I send hugs to you and ur ds!
post #13 of 58
No, it is NOT your child's fault! This dog is a bad fit for your family, plain and simple.

Your 7yo was simply acting like a 7yo. If he was intentionally mistreating the dog, doing things "he knew better than to do", then you might be able to say it's "his fault" the dog needs to be rehomed. But that's not the case here.
post #14 of 58
Giving the dog back is hard enough. Shaming and blaming will leave lasting scars don't do it.
post #15 of 58
Your son is young. Honestly, its not HIS fault that he's not listening and following instructions in regards to the dog. That's the parent's job to ensure proper behavior from their kids.

I also agree with you, the dog probably should've never been placed with you.
post #16 of 58
It's not your ds's fault and, on some level, your dh knows that. It sounds like your ds is not the only one who had trouble getting over the cat's death.


I'll bet your dh already loves that dog and is hurting over needing to return him to the shelter.
post #17 of 58
I would ask him why he wants to tell ds that. What is the outcome he hopes to achieve? - then go from there and help dh find a way to meet that goal without shaming ds and making him feel responsible for something that is not his fault
post #18 of 58
Quote:
Originally Posted by BoringTales View Post
Your son is young. Honestly, its not HIS fault that he's not listening and following instructions in regards to the dog. That's the parent's job to ensure proper behavior from their kids.

I also agree with you, the dog probably should've never been placed with you.
just want to clarify..

are you blaming the mom and dad for their son acting like a typical seven-year-old? Because while it's important to, as parents, teach our children how to respect and behave appropriately toward animals (and people!) I don't feel that anyone should be blamed for a child not remembering/paying attention to the 'rules'.

and no, the dog should not have been placed with a child-oriented family. My in-laws have an adopted german shepard also who sounds very similar. we love the dog but I am terrified to have the kids anywhere near her. We haven't visited for a long time..

I'm sorry you are dealing with this.. and please don't let your husband make this any harder for your poor boy than it already is.

Hope everything works out
post #19 of 58
Agreed that this is absolutely not your child's fault. In terms of your DH, can you take the focus away from child entirely? If the dog bit YOU, you cannot keep him because he might bite others, especially guests. Regardless of age, but especially a risk to children guests. Who you will probably want to have lots of over the years. Better to return the dog to the rescue to be re-homed than have some parent of a bitten child demand the dog be put down. And honestly, I think those are the two scenarios you are faced with. Dog gets new, better-for-him home or dog is destroyed because he bites the wrong person. Your child doesn't actually figure in that equation at all.
post #20 of 58
What is your dh's goal in telling ds that returning the dog is his fault? What does he think that will accomplish?

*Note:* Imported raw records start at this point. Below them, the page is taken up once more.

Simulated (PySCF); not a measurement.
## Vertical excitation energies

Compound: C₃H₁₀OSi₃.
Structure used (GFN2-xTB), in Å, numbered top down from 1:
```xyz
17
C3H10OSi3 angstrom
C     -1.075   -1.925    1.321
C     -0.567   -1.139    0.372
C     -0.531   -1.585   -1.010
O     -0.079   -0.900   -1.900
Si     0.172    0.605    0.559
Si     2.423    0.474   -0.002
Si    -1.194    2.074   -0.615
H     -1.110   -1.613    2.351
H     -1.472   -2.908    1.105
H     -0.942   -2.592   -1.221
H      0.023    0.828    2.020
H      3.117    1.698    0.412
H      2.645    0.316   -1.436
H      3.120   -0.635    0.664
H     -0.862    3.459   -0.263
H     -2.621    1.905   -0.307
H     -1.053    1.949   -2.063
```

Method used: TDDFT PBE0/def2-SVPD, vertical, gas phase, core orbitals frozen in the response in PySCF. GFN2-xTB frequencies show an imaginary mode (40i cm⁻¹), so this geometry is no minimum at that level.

Most certainly this is not your son's fault. It sounds like the dog has aggressive tendencies and isn't a good fit for a house with children. It happens. How on earth is that your son's fault?

We have a new puppy, he's been with us just over 6 weeks. I have to keep reminding ds how to hold him & play gently. They are becoming good friends, but ds has to be reminded a gazillion times how to handle and treat the puppy.

I would have a serious talk with your dh, maybe he's hurt that you are going to have to return the dog. But show him this thread and let him know your ds's behavior is very age appropriate and normal ... none of this is his fault and he should not be shamed or made to feel guilty.

There are plenty of dogs that would LOVE your son laying on them, playing with him. You just didn't get the right fit this time. Our dog love to jump on ds's back, then ds tries to roll over on him and the dog jumps off and runs in circles around ds. It's adorable. Not all dogs will have a problem playing the way your son plays.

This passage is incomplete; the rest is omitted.